Q: How can I load data using Unicode control characters as delimiters?
The first parameter to !PigStorage is the dataset name, the second is a regular expression to describe the delimiter. We used `String.split(regex, -1)` to extract fields from lines. See java.util.regex.Pattern for more information on the way to use special characters in regex.
If you are loading a file which contains Ctrl+A as separators, you can specify this to PigStorage using the Unicode notation.
LOAD 'input.dat' USING PigStorage('\u0001')as (x,y,z);
Q: How do I make my jobs run on multiple machines?
Use the PARALLEL clause:
C = JOIN A by url, B by url PARALLEL 50;
Q: How do I make my Pig jobs run on a specified number of reducers?
You can achieve this with the PARALLEL clause. For example:
C = JOIN A by url, B by url PARALLEL 50.
Besides PARALLEL clause, you can also use "set default_parallel" statement in Pig script, or set "mapred.reduce.tasks" system property to specify default parallel to use. If none of these values are set, Pig will only use 1 reducers. (In Pig 0.8, we change the default reducer from 1 to a number calculated by a simple heuristic for foolproof purpose)
Q: Can I do a numerical comparison while filtering?
Yes, you can choose between numerical and string comparison. For numerical comparison use the operators =, <>, < etc. and for string comparisons use eq, neq etc.
Q: Does Pig support regular expressions?
Pig does support regular expression matching via the `matches` keyword. It uses java.util.regex matches which means your pattern has to match the entire string (e.g. if your string is `"hi fred"` and you want to find `"fred"` you have to give a pattern of `".*fred"` not `"fred"`).
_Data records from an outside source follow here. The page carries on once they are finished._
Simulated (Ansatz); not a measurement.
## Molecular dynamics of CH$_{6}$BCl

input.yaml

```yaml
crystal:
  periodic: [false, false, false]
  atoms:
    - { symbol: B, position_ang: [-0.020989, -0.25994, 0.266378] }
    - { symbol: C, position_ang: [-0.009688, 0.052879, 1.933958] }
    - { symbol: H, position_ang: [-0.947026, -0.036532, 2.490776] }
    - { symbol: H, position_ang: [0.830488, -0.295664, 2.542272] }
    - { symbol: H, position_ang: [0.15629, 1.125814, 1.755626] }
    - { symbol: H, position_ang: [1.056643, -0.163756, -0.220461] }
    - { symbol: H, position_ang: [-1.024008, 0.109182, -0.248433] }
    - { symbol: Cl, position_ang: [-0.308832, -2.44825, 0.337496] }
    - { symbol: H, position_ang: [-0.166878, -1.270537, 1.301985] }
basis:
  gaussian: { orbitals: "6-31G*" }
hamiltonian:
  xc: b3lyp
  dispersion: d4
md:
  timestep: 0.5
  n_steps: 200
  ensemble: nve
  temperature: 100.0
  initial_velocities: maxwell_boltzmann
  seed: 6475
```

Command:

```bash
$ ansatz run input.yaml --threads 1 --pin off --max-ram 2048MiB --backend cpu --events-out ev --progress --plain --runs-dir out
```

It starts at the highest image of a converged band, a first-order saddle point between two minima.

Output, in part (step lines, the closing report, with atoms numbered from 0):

Q: How do I prevent failure if some records don't have the needed number of columns?
You can filter away those records by including the following in your Pig program:
A = LOAD 'foo' USING PigStorage('\t'); B = FILTER A BY ARITY(*) < 5; .....
This code would drop all records that have fewer than five (5) columns.
Q: Is there any difference between `==` and `eq` for numeric comparisons?
There is no difference when using integers. However, `11.0` and `11` will be equal with `==` but not with `eq`.
Q: Is there an easy way for me to figure out how many rows exist in a dataset from it's alias?
You can run the following set of commands, which are equivalent to `SELECT COUNT` in SQL:
a = LOAD 'mytestfile.txt'; b = GROUP a ALL; c = FOREACH b GENERATE COUNT(a.$0);
Q: Does Pig allow grouping on expressions?
Pig allows grouping of expressions. For example:
grunt> a = LOAD 'mytestfile.txt' AS (x,y,z); grunt> DUMP a; (1,2,3) (4,2,1) (4,3,4) (4,3,4) (7,2,5) (8,4,3) b = GROUP a BY (x+y); (3.0,{(1,2,3)}) (6.0,{(4,2,1)}) (7.0,{(4,3,4),(4,3,4)}) (9.0,{(7,2,5)}) (12.0,{(8,4,3)})
If the grouping is based on constants, the result is the same as GROUP ALL except the group-id is replaced by the constant.
grunt> b = GROUP a BY 4; (4,{(1,2,3),(4,2,1),(4,3,4),(4,3,4),(7,2,5),(8,4,3)})
Q: Is there a way to check if a map is empty?
In Pig 2.0 you can test the existence of values in a map using the null construct:
m#'key' is not null
Q: How can I specify the number of nodes Pig allocates?
> pig -Dhod.param='-m 3' my_script.pig
Three (3) nodes is the minimum.
Q: I load data from a directory which contains different file. How do I find out where the data comes from?
You can write a LoadFunc which append filename into the tuple you load.
Eg,
A = load '*.txt' using PigStorageWithInputPath();
Here is the LoadFunc:
public class PigStorageWithInputPath extends PigStorage { Path path = null; @Override public void prepareToRead(RecordReader reader, PigSplit split) { super.prepareToRead(reader, split); path = ((FileSplit)split.getWrappedSplit()).getPath(); } @Override public Tuple getNext() throws IOException { Tuple myTuple = super.getNext(); if (myTuple != null) myTuple.append(path.toString()); return myTuple; } }
In Pig 0.8.0 and beyond, you need to set "pig.splitCombination" to false for PigStorageWithInputPath work correctly.